25 for ’25 Honoree: Gitanjali Rao
We’re celebrating ten years of the Congressional App Challenge by spotlighting 25 outstanding young alumni shaping the future of technology and innovation. On these pages, you’ll meet the honorees, explore their journeys from CAC competitors to changemakers, and see where they’re headed next.
About Gitanjali Rao
Gitanjali Rao, 19, won the Congressional App Challenge in Colorado’s 4th District in 2015. She is a young innovator, author, and UNICEF advocate whose work in STEM and social impact has reached students in more than 50 countries.
CAC: How did participating in the Congressional App Challenge contribute to your personal journey, career path, and accomplishments so far?
GR: Participating in the Congressional App Challenge at 14 years was one of the first times I realized the power of technology to create meaningful social change. My app idea “Kindly” was inspired by cyberbullying issues I saw around me, and the experience gave me the confidence to take those ideas seriously. It wasn’t just about coding. It was about identifying real problems, designing practical solutions, and sharing them with a broader audience.
That moment became a turning point in my journey. It encouraged me to pursue innovation as more than just a hobby, but as a career path focused on using science and technology for social good. Many of my later accomplishments such as collaborating with UNICEF to roll out the Kindly product as a digital public good grew from the same spirit I first nurtured during the challenge. Looking back, the Congressional App Challenge didn’t just teach me to code better; it taught me to think bigger, to connect with mentors and peers, and to see myself as part of a larger community of changemakers.
CAC: Try to remember back to competing in the CAC – what was your app about and why did you create it?
GR: Kindly, was a service and an initial prototype app I developed to help detect and prevent cyberbullying using AI / Natural Language Processing.
CAC: What are you most proud of in your academic or professional career thus far?
GR: What I am most proud of so far is the global impact of my innovation workshops. Over the last five years, I’ve had the privilege of reaching more than 120,000 students across 50 countries. These workshops are not just about teaching STEM or coding skills, they are about empowering young people to believe in their own ability to create change.
Seeing students take the five-step innovation process I share and then apply it to issues in their own communities has been the most rewarding part of my journey. It reminds me that innovation is contagious, and when you equip others with the right tools, the ripple effect can reach far beyond what you could achieve alone. That collective impact is what makes me the proudest.
CAC: Let’s look into the future – where do you hope to be in 2035?
GR: I plan to keep expanding my workshops and collaborating with more rural schools and refugee camps, while helping build maker spaces in underserved regions.
CAC: What excites you most about the future of technology and innovation?

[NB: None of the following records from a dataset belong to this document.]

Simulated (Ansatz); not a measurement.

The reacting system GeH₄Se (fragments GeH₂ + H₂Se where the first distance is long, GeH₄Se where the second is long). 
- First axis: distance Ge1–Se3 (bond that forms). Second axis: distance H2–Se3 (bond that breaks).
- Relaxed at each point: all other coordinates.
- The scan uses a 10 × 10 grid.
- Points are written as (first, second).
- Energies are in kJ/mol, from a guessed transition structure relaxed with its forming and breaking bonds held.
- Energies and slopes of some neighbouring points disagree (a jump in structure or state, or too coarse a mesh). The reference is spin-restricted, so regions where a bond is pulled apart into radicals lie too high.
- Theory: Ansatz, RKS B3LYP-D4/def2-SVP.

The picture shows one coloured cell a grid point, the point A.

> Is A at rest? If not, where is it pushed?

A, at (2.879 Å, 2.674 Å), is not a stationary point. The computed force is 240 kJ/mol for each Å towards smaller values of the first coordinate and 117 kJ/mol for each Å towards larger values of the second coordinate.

GR: We are entering an era where young people everywhere will have access to the tools and platforms to turn their ideas into reality, and that democratization of innovation will allow us to tackle global challenges together. Innovation is no longer limited to will no longer be limited to University labs, research institutions or corporations.
I’m especially inspired by the way AI is evolving, where it is not to replace creativity or critical thinking, but to take care of mundane and repetitive tasks so that humans can focus on imagination, empathy, and solving complex problems. Technology is becoming more human-centered, and the future excites me because it’s not just about what we invent, but how those inventions empower communities, create opportunities, and make the world more sustainable and inclusive.